52ft Malcolm Tennant designed Power Catamaran
52ft Malcolm Tennant designed Power Catamaran

Malcolm Tennant: Yacht DesignerFor some fifteen years now, Malcolm Tennant has been designing power boats that combine something of the old and something of the very new.

To make a leap forward in comfort and economy, Malcolm looked back to the close of the 19th century and the early years of the 20th. Malcolm Tennant accepted the powerboat wisdom of that time and used it in the designing of very modern power catamarans that can have very much more living space than their monohull cousins, and that easily surpass them in comfort and economy.

"The Power of Multihulls" magazine calls Malcolm Tennant one of today's foremost power catamaran designers.

Let's Get Technical...Froudes Law Revisited 

When we take a closer look at the science behind the design, we start first with Froudes Law. Current thinking has it that to go fast in smaller craft, it is necessary to plane. This is because the usual monohull displacement craft is restricted to a speed of approximately 1.34 times the square root of their waterline length [Froudes Law].

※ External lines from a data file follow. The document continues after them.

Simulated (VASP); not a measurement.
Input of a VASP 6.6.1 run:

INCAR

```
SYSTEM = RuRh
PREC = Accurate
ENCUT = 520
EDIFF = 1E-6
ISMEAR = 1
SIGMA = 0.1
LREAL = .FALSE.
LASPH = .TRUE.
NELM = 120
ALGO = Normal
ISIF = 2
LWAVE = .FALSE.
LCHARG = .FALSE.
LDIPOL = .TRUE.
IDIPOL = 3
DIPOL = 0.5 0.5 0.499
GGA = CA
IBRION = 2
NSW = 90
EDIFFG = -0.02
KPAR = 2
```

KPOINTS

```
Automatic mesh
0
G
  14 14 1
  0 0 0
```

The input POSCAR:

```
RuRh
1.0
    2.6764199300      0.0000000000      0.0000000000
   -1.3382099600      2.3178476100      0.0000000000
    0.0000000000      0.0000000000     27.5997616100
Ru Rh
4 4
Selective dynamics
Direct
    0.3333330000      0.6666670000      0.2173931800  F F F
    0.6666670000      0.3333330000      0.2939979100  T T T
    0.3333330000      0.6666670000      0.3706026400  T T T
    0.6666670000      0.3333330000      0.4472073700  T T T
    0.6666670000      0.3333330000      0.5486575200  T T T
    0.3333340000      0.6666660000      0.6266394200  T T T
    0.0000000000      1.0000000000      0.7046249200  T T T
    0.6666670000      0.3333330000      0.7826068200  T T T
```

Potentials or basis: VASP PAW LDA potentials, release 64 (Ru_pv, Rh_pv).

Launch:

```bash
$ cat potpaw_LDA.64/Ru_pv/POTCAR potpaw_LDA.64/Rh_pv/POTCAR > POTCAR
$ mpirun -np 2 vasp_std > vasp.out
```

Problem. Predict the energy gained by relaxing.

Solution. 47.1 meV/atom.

To drive a normal displacement vessel faster than this requires an inordinate amount of horsepower and may even lead to the vessels foundering in their bow and stern waves, or rolling their gunwales under from the enormous torque produced.

Planing is a way of circumventing Froudes Law by getting the vessel to plane on top of the water where the wave making drag is no longer a restriction on their performance.

However, planing craft do need to be relatively light (ie: have good power to weight ratios, and planing surface area to weight ratios) and can prove to be very inefficient when they are not planing. In fact, they are not as economical to run at some speeds as is a displacement craft.

So... it seems we have two distinct types of boat: One that is fast but not economical at slower speeds and that can have a bone jarring ride in a seaway; the other economical and comfortable in a seaway but is slow.

Let's take a closer look at the design challenge: Can we combine the best features in both?

Froudes Law

*WATER LINE LENGTH determines maximum speed in displacement mode. Generally called Froudes Law, for non-planing, non hydrofoil boats there is a relationship between maximum speed and the square root of the water line length.

Not an absolute limit, Froudes law is usually used to define a "hull speed" beyond which each, say, 10% increase in speed will require the propulsive power to double.

For long narrow hulls, those with length/width ratio of 15 or more, the Froude barrier becomes softer, and it is possible to push thru to the so called "forced displacement" mode, but at significant drag price.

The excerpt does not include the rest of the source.